Salt Life’s Expansion

Salt Life has added 4 new locations in Q3 to bring their total to 20 retail locations from 12 in Q3 ’21. Despite increasing their fleet size by two-thirds, Q3 sales for Salt Life were only up 30% y/y and 22% comparing 9 months ended. This leads me to believe that although the Salt Life group has better margins than the Delta Group segment (51.6% vs 19.6% 9 months ended), the Salt Life brand is not going to be the growth driver that investors may have hoped it would be. In addition, most of Salt Life’s sales comes not from their new locations, but rather from their wholesale channels.

Salt Life Sales by Channel

Salt Life Sales by Channel (Q3 22 10Q)

This implies that the majority of Salt Life’s revenue comes from selling their branded shirts in bulk to other retailers. There would not be any cause for concern given a thriving economic environment, but as previously mentioned, persistent inflation along with unpredictable consumer demand has caused excess inventory levels at many retailers. If retailers start dialing back on purchases right after Salt Life’s record expansion, Salt Life may be forced to turn to heavy discounting to clear their merchandise. Therefore, it is possible that Salt Life may be an operating margin liability given growing consumer uncertainty.

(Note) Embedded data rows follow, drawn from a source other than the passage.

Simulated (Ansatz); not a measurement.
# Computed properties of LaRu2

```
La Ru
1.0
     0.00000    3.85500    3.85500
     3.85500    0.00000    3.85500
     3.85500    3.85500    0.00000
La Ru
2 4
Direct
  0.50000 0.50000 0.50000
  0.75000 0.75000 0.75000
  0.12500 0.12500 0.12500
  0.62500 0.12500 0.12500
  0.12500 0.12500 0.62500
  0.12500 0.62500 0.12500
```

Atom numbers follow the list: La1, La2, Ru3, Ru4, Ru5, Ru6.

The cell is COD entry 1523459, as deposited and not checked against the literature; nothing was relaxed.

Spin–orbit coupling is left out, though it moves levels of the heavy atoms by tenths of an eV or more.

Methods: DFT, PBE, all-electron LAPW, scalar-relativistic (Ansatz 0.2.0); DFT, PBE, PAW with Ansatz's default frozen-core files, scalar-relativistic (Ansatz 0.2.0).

Given the trends shown in the new earnings report, I have created 3 scenarios for the next twelve months. The details of each scenario are shown below:

  • Bear Case (0% sales growth, 21.5% gross margin, 16.5% SGA/Sales)
    • As Q3 sales growth y/y came out to 6%, there is a possibility that demand for DLA’s products could stagnate or even decline given macroeconomic uncertainties. This would lead to less pricing power as the higher input costs, that were confirmed by management, make their way to the top of the inventory pipeline. This would lead to gross margin contraction and higher SGA/Sales deleveraging.
  • Neutral Case (3% growth, 22% gross margin, 16.25% SGA/Sales)
    • While the future of the economy is still uncertain, consumer spending remains resilient. Although persistent inflation and higher interest rates may eventually force consumers to dial back on discretionary purchases, Delta Apparel has demonstrated adequate pricing power. Therefore, DLA may still see some sales growth the next 12 months. However, high-cost inventory still remains and Q3’s report foreshadows further margin compression. I believe this scenario to be the more likely of the 3.
  • Bull Case (5% growth, 22.5% gross margin, 16% SGA/Sales)
    • Being reasonably optimistic, consumer spending could continue defying expectations. If the demand for custom apparel still remains strong relative to other discretionary categories and/or the DTG2GO subsidiary announces another lucrative partnership, this scenario would imply little to no change in Delta Apparel’s pricing power and higher cost inventory having less of an impact on margins.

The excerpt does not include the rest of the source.